The State of Carrier Aggregation in Paris

Back in 2016 I noted on this site that one German network operator had by that time deployed 50 MHz worth of LTE in the center of Cologne where I live. I was impressed! Others have also not been idle since then and when I was in Paris recently, I noticed that Orange also has an impressive array of channels on air which can be used simultaneously by devices.

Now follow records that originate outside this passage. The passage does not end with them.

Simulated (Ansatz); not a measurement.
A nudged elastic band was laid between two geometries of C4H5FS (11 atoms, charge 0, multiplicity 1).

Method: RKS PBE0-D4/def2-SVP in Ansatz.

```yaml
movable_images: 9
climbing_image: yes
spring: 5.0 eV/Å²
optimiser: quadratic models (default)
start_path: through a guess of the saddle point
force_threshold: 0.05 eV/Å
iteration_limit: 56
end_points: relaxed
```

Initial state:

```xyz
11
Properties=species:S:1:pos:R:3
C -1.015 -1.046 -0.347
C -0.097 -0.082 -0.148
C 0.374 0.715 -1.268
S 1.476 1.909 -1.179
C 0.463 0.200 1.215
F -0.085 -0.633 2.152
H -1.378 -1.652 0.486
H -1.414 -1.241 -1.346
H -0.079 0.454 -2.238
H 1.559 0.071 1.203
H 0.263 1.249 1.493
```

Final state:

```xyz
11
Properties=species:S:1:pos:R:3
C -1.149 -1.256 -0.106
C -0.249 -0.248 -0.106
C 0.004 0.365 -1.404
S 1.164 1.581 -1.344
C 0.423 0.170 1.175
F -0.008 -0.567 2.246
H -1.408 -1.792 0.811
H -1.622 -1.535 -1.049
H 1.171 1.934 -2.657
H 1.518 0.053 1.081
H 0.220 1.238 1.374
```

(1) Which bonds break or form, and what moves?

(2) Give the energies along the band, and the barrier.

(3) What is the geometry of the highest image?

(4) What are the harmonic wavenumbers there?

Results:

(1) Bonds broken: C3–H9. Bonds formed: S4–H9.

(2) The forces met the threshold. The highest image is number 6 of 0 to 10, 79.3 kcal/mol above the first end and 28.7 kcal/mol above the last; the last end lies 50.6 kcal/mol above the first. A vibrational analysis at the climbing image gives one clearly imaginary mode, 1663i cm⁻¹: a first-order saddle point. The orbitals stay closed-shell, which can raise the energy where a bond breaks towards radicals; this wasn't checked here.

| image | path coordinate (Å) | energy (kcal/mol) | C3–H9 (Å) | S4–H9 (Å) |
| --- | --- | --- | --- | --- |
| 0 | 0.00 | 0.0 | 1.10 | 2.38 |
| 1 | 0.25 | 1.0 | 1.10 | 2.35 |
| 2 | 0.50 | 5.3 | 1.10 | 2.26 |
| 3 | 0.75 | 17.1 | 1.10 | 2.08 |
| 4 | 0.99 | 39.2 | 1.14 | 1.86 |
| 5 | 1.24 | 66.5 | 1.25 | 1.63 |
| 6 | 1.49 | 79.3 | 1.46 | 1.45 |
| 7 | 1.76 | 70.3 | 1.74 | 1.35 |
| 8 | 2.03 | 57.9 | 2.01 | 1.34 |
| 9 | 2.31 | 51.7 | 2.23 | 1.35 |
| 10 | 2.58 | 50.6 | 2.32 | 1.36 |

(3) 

At the place of the conference I attended, Orange was on air with 20 MHz in Band 3 (1800 MHz) which served as the ‘Primary Component Carrier’, 20 MHz of band 7 spectrum (2600 MHz), 10 MHz of band 1 spectrum (2100 MHz) and 10 MHz in band 20 (800 MHz). The network and my device supported 4 Carrier Aggregation (4CA) so all channels were accumulated to an overall channel bandwidth of 60 MHz (!) and I could get around 150 MBit/s out of the channel under fairly good signal conditions and still 30-50 Mbit/s while in the meeting room with quite unfavorable signaling conditions. Very nice indeed!

Spectrummonitoring.com has the details of which of frequency assets Orange has available in France. According to them, they have pretty much everything on air they own. They have an additional 10 MHz of spectrum in band 8 (900 MHz) which they must still use for GSM, an additional 10 MHz of spectrum in band 8 (2100 MHz) which they probably use for UMTS, and an additional 15 MHz in band 7 (2600 MHz) which they could in theory use for LTE right away. In other words, they have already significantly re-farmed 3G spectrum for LTE.

And that also means that there is little they can do to further increase network capacity at this point in time other than increasing the number of cell sites or press the 3.5 GHz band into service with 5G, which, however, does not seem to given out by the regulator yet. So until that happens, it’s a bit downhill from here while demand keeps rising.